I wish there had been a surprise or two. But there wasn’t even one. Which does NOT mean there wasn’t big news. There was. Plenty of it, too.

( 1 ) BIG STORY OF THE NIGHT : the 2nd Suffolk District, which finally, after almost 40 years, elected a Charlestown guy, the Town’s first elected voice since Jimmy Collins left office in the late 1970s. Dan Ryan, an aide to Congressman Mike Capuano, did the trick:

Charlestown vote : Dan Ryan 2,071, Chris Remmes 359, Roy Avellaneda 122
Chelsea vote : Dan Ryan 229, Chris Remmes 79,l Roy Avellaneda 1,038
Totals : Dan Ryan 2,290 Chris Remmes 438, Roy Avellaneda 1,260

Total vote cast : 3,901. I predicted 4,000

Charlestown wanted this seat badly. BADLY. It outvoted Chelsea two to one. The usual vote is six to five Charlestown. But not this time.

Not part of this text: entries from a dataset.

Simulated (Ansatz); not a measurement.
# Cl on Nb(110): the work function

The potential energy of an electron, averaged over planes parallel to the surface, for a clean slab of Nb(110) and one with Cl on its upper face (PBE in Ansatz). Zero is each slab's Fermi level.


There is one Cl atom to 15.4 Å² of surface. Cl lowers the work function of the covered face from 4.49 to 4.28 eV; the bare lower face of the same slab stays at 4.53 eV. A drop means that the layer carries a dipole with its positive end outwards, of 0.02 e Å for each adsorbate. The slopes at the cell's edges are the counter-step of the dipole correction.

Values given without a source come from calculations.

Not many of Jack Kelly’s young Charlestown generation — who buoyed Kelly’s strong City Council candidacy in last year’s Boston elections — seemed to show. It was an older vote. In three hours at Charlestown polls — I visited each one — I saw only one millenial show up to cast a ballot. Nor were many young people visible at Ryan’s victory party. he won the race two to one; a message has been sent, and it’s a good one; but Ryan has serious work to do outreaching to the millenials whose lives have been ravaged by the drug war that Mayor Walsh last year proclaimed, at a Charlestown “Mondays with Marty’ meeting, was afoot on the streets of what is now Dan Ryan’s base.

A re-election campaign awaits Ryan.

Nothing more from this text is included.